Social responsibility at Savista: Symbiotic living with neighbours
The pictures here are of women from the farming community around us, cutting the tall grass on the Savista grounds overgrown since the last showers. This is grass that the tractor driven lawn mower failed to capture, which happens either because those clumps of grass had already grown too tall or – and this is more often the case – because these clumps are in spaces that are not accessible to the lawn mower. In the summer, during the rains, and in the weeks following the rainy season, such women grass cutters are a familiar sight at Savista in the very early mornings before they begin their daily grind back home.
The women prize this succulent grass for their milch cattle. Almost all of Savista’s neighbours are farming families, and virtually every family owns at least few milch cattle – buffaloes and cows – whose milk is consumed by the family and the surplus sold to the local dairy. Domestic animals are traditionally women’s responsibility, in addition to their other responsibilites for housework and child care, and for work on the family farm or wage labour on other farms or construction sites. Thanks to women’s tireless labour, their families’ nutritional needs are met with plenty of milk.

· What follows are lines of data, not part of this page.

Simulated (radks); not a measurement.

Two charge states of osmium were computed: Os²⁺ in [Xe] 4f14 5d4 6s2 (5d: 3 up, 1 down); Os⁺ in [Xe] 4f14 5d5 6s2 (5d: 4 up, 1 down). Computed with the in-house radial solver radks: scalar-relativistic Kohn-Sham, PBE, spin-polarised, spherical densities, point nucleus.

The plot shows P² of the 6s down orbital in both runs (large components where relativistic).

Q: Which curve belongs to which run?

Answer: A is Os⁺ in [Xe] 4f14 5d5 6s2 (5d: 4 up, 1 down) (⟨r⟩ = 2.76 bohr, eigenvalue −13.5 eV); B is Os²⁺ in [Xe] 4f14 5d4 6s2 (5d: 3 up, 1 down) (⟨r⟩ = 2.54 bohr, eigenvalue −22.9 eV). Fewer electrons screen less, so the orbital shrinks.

Round the year, when the fields all around are either lying fallow or are under intensive cultivation, Savista remains a green grass-covered oasis. Rather than priding ourselves on standing out as an exotic and ‘luxury’ transplant in the rural countryside, we at Savista endeavour to have as close an identification as we can with our agrarian location. The abundant supply of grass that our regular mowing yields, as well as the clumps of tall grass that need to be hand-cut, are all freely available without charge to whoever in our surroundings needs the grass. We buy our requirement of milk from these households, as this is an assured source of grass fed buffalo/cow milk.